WASHINGTON (AP) _ Immigration rights groups are pursuing a challenge to a key part of the new immigration law after losing a bid to stop the measure from taking effect today.

The groups won a short-lived victory Monday when a federal judge ordered the law not to take effect. Hours later, an appeals court blocked the judge’s decision and let the law take effect.

Government lawyers argued that a delay would cause confusion, possibly jeopardizing thousands of deportation cases.

Immigration and Naturalization Service spokesman Brian Jordan disclosed the appeals court action early today after an emergency hearing Monday night.

At issue is a piece of last year’s massive immigration law that expedites the deportation of travelers carrying fraudulent or invalid documents. Immigrant groups filed suit against the new deportation provision, saying the government had not published regulations implementing the provision 30 days before it was to take effect, as administrative law requires.

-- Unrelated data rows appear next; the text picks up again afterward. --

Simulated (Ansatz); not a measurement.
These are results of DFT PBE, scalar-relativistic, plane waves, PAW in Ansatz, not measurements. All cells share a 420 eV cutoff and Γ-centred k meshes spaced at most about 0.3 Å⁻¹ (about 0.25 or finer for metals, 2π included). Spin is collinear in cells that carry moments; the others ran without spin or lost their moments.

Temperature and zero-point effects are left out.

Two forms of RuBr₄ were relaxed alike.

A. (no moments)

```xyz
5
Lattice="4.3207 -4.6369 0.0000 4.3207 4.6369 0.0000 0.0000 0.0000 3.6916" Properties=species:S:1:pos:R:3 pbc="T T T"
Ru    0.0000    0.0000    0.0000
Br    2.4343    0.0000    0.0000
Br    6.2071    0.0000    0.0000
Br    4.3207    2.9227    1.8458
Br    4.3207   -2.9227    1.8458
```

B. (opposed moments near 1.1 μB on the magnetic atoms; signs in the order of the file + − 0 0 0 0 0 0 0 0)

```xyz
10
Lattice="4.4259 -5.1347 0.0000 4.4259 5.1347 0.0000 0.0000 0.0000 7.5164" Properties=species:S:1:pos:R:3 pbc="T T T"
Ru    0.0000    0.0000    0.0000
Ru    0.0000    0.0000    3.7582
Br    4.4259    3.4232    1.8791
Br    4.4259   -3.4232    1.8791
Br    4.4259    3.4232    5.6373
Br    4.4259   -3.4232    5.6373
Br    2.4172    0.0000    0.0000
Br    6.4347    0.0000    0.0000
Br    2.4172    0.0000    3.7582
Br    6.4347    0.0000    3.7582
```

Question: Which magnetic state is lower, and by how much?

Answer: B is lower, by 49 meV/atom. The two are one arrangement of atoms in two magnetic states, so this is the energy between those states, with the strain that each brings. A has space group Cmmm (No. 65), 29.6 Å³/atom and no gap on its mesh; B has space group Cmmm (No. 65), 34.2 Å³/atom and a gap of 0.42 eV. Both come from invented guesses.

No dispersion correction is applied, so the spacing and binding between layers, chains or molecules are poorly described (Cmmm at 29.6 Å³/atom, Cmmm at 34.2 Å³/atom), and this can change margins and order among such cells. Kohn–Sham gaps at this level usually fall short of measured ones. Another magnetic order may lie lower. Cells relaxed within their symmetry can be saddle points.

U.S. District Judge Emmet G. Sullivan agreed and ordered the regulations suspended until Saturday, 30 days after they were published. He said the law made ``significant, complex changes,″ and there was ``no doubt″ in his mind that Congress intended for the public to have the full 30 days.

The government immediately appealed to the U.S. Court of Appeals for the District of Columbia circuit and Sullivan’s stay was lifted.

But in an unusual move, the three appellate judges said, ``We exhort the attorney general not to apply the challenged regulations where the arguable failure to provide the full 30 days’ notice required by the act may have prejudiced any person covered under the act.″

A coalition of immigrant groups was due in court today to argue in a second lawsuit that the INS, in the interest of moving cases more quickly, was trampling on the rights of would-be immigrants.

The groups argued that the intent of Congress had been that the INS tell people entering the country that they may apply for asylum.

The INS regulations do not direct immigration officers to inform people of their rights unless they ask, said Sara Campos, staff attorney for the Lawyers’ Committee for Civil Rights, which filed the suit along with the American Civil Liberties Union.

``How do you know who may be eligible unless you tell them?″ she said.

But an INS attorney said Monday night that people will be informed of their rights under the new regulations. ``We fully believe we’re consistent with the law,″ INS General Counsel David Martin said.

A federal judge was considering this point at today’s hearing.

In the meantime, the law took effect at 12:01 a.m. today.

In court Monday, government attorneys argued that delaying the regulations would be a disaster. ``It’s going to be sheer chaos,″ Justice Department attorney Linda Wendtland told the court. The INS was expected to process more than 5 million people entering the country between today and Saturday.

Wendtland said computers were programmed to accept only new forms beginning today and 24,000 immigration agents have been trained to use the new regulations and would not know what to do without them.

``It would leave those agents entirely at a loss for how to proceed,″ she said.

The old law gave people trying to enter the country much longer to argue their case, providing them time to consult with friends and lawyers _ or, critics charged, simply disappear.

Under the new law, the rights of federal courts to review deportation and exclusion decisions would be sharply reduced. And the provisions institute three- and 10-year bars to re-entry for certain people found in the United States without authorization.